Seized N. Korea ship accused of violating US sanctions could be auctioned, used in Navy SEAL training

The ship was seized for carrying banned exports of coal, prosecutors said.

The North Korean bulk cargo carrier formally seized by the United States this week could become an auction item or a training boat for Navy SEALS.

The Wise Honest, North Korea’s second-largest cargo vessel, is on its way to American Samoa after federal prosecutors said Thursday that the ship was seized because it carried banned exports of North Korean coal.

“Today’s civil action is the first-ever seizure of a North Korean cargo vessel for violating international sanctions,” U.S. attorney Geoffrey S. Berman said in a statement from the Justice Department.

“Our Office uncovered North Korea’s scheme to export tons of high-grade coal to foreign buyers by concealing the origin of their ship, the Wise Honest," the statement continued. "This scheme not only allowed North Korea to evade sanctions, but the Wise Honest was also used to import heavy machinery to North Korea, helping expand North Korea’s capabilities and continuing the cycle of sanctions evasion. With this seizure, we have significantly disrupted that cycle. We are willing and able to deploy the full array of law enforcement tools to detect, deter, and prosecute North Korea’s deceptive attempts to evade sanctions.”

The seizure begs the question: what does the US do with the 17,000 ton ship?
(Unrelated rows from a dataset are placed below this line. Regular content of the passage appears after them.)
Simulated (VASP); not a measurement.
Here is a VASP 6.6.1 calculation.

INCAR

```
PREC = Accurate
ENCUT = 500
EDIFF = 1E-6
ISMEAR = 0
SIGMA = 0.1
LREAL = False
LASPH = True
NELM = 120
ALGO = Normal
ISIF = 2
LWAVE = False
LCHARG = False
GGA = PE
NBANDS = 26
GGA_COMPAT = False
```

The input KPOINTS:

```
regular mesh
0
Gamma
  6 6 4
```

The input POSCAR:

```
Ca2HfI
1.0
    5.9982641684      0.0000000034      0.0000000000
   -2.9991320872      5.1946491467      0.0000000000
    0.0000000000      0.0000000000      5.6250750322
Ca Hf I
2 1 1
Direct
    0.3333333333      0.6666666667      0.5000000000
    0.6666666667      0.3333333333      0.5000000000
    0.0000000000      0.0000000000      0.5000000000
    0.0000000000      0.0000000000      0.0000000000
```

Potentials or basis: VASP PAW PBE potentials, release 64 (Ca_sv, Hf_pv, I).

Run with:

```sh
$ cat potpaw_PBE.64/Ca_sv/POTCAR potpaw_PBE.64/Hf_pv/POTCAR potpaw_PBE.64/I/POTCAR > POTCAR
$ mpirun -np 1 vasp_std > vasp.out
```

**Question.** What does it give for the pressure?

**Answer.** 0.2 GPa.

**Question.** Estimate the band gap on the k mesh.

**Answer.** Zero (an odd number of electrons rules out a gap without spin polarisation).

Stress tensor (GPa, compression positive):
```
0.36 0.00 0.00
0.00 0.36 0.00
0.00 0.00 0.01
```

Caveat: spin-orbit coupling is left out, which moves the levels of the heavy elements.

As evidence of a criminal scheme to evade international sanctions, the ship is now an asset subject to forfeiture proceedings, federal prosecutors said.

“Following the approval of the forfeiture by Court, the Attorney General may direct the disposal of the property by sale or any other commercially feasible means,” said Nicholas Biase, spokesman for the U.S. Attorney’s office for the Southern District of New York.

Assets seized by the feds are often put up for sale at auction. If that’s what happens in this case, then the Wise Honest could be purchased and put back into service as a commercial ship.

“Frankly, members of the American public could have an opportunity to buy it,” said Sharon Levin, a former federal prosecutor now in private practice at WilmerHale in New York. “Someone could buy it and turn it into a party boat or cruise ship and the money could ultimately go toward victims of terrorism.”

Levin, the former chief of the Money Laundering and Asset Forfeiture Unit of the Southern District of New York, referred back to the sale of another large asset that had been used to help compensate terror victims: a skyscraper in New York City at 650 Fifth Avenue.

The building had allegedly been owned by Iran and was seized in the largest terror-related civil forfeiture in U.S. history. A court-approved plan to sell the building calls for the proceeds to go to victims of Iranian state-sponsored terrorism.

If there is no sale, the vessel could also be sunk or used by the Navy or another branch of the service for training, according to a source familiar with the case who was not authorized to speak publicly about it.